In his second assignment of error the defendant contends it was error to read into evidence a statement of Anthony Quinn Jackson, one of the friends of Frank Nickerson, Jr., who was in the house at the time of the shooting. During his testimony Mr. Jackson stated that he could not remember what happened after he heard the shots fired. The State then showed him a writing which he had signed. He testified that he remembered making a statement to a deputy sheriff five weeks after the shooting and that he saw the deputy sheriff write it down. He testified he told the truth to the deputy and that he and the deputy had signed it. The witness then read into evidence the statement which had been signed by him and the deputy. He read from the statement that after hearing two shots, "then I heard a voice saying, `I done told you to leave her alone.'"

This assignment of error presents a question under N.C.G.S. § 8C-1, Rule 803(5) which provides in part:

The following are not excluded by the hearsay rule, even though the declarant is available as a witness: .... (5) Recorded recollectionA memorandum or record concerning a matter about which a witness once had knowledge but now has insufficient recollection to enable him to testify fully and accurately, shown to have been made or adopted by the witness when the matter was fresh in his memory and to reflect that knowledge correctly. If admitted, the memorandum or record may be read into evidence but may not itself be received as an exhibit unless offered by an adverse party.

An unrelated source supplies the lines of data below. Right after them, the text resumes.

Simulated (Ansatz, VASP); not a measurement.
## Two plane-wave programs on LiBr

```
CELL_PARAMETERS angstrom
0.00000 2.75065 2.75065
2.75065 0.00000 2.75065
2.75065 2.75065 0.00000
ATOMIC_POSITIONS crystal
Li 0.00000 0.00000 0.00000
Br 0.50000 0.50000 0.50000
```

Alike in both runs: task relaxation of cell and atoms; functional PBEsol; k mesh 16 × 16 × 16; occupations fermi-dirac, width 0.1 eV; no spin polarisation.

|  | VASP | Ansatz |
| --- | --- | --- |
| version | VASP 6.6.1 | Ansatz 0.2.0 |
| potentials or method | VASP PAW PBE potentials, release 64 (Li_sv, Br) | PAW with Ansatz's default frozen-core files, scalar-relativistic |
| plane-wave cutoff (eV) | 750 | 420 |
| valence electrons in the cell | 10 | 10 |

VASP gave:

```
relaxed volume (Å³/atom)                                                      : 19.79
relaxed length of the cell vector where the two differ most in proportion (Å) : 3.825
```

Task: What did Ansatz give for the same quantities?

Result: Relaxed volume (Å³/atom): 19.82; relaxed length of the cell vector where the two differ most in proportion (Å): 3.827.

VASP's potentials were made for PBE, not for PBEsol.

This rule is a codification of the recorded past recollection rule that existed when the Rules of Evidence were adopted by the General Assembly. See 1 Brandis on North Carolina Evidence § 33 (2d rev. ed. 1982) and State v. Wright, 282 N.C. 364, 192 S.E.2d 818 (1972). We hold the reading of the statement was admissible under the rule. The testimony of Anthony Quinn Jackson showed that he once had knowledge about the matter but at the time of the trial could not recall it sufficiently to testify about it at trial. He testified further that he told the truth to the deputy and saw him write it down. He then signed the statement. This satisfies the requirement of the Rule that the statement be adopted by the witness when the matter was fresh in his memory and reflected his knowledge accurately.

The defendant argues that the statement was not admissible because it was not shown that it was made while the matter was fresh in the memory of the witness. The statement was made approximately five weeks after the incident. The trial occurred approximately five months after the statement. We believe the superior court could properly conclude from this evidence that the matter was fresh in the witness' memory at the time of the statement.

The defendant also contends the witness did not adopt the statement. The witness testified that he remembered making a statement to the officers but he did not remember making that part of the statement which was read into evidence. We hold that the witness' testimony that he made a truthful statement to Mr. Slaughter, that he saw Mr. Slaughter take down his statement and that he signed the statement *763 is sufficient for the court to have concluded the witness adopted the statement. The defendant's second assignment of error is overruled.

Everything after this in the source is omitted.